Honorable Mention, Book Passage Travel Writer’s Conference Contest
August 2002
The client wasn’t terribly impressed with our presentation, my boss wasn’t happy with me, as usual, and I spent most of the slow Friday evening drive from San Francisco to the Tuolumne River trying to figure out what should have or could have. By Saturday morning I had unwillingly thought through several careful strategies to improve my lot at my miserable job while my wife Nina stood on the bank of the river and decided between oar boats or paddle boats. I wanted to talk more about my job, complain about how life wasn’t as adventurous as it used to be when we were traveling, get her to feel sorry for me, to tell me to quit. Nina was busy asking people if they had been rafting before.
“But this is important,” I whisper whined.
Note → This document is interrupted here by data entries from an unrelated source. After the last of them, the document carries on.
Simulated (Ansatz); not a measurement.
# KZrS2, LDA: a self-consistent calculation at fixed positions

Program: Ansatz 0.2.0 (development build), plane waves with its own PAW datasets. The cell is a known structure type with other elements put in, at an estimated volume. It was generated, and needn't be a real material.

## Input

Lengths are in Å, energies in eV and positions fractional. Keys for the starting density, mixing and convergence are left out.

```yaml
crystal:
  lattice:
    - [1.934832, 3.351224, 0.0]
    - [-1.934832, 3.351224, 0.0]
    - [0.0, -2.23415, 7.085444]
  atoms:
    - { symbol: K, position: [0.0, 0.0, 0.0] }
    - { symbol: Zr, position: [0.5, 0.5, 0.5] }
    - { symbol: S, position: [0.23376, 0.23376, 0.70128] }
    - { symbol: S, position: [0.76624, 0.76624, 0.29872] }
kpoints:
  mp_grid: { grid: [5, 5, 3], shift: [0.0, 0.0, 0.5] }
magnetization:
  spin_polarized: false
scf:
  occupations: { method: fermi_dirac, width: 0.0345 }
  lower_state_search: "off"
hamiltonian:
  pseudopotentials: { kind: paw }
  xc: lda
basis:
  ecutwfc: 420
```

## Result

She looked at me, annoyed, almost said something quickly, stopped, then whispered in a tone that was somehow on my side, “This is more important,” she said so convincingly that I didn’t quite know what to say, so I said nothing.
We got into a paddle boat, a raft with four other inexperienced river rafters and a guide and followed the other rafts down the river. The water, the canyon, the air, were quiet. I closed my eyes and paddled to the rhythm of the others. The repetitive action was soothing, tiring, numbing. Good. Whoosh, lift, forward, whoosh. I drifted away from my work, I dreamt of our traveling days, a time of freedom, of long, slow bus rides and talking with the locals, not knowing what’s ahead, not even certain where you’ve been, but there you are, not worried about it, just going with it. I longed for it like youth, but it seemed so far away. I let out a sigh that was sadder than I thought I was capable of. I opened my eyes.
The raft went out from under me with a sharp jolt, I flipped backwards off the edge, the paddle flew out of my hands, and I heard a thwack that sounded just like a helmet hitting a boulder. My helmet. My head is in my helmet. Action was quick and I was slow, quick and slow. In another split second, I was under water. I was calm as if I were dead and I wondered ever so quickly if maybe I were, but how would you know what dead felt like? I instinctively opened my mouth to yell or get air, but got only water so I closed it. So much for instincts. I flapped my arms and kicked my legs but I was in a washing machine filled with champagne. “Don’t panic, let the water take you,” a calm voice told me, Nina’s voice. She loves me so much. I stopped my flailing and looked for clear water, fewer bubbles. It was quiet, deafening. Finally, I was moving. The bubbles were thinning, I saw blue, my head was above water, I gasped. Air. Lots of great-tasting air.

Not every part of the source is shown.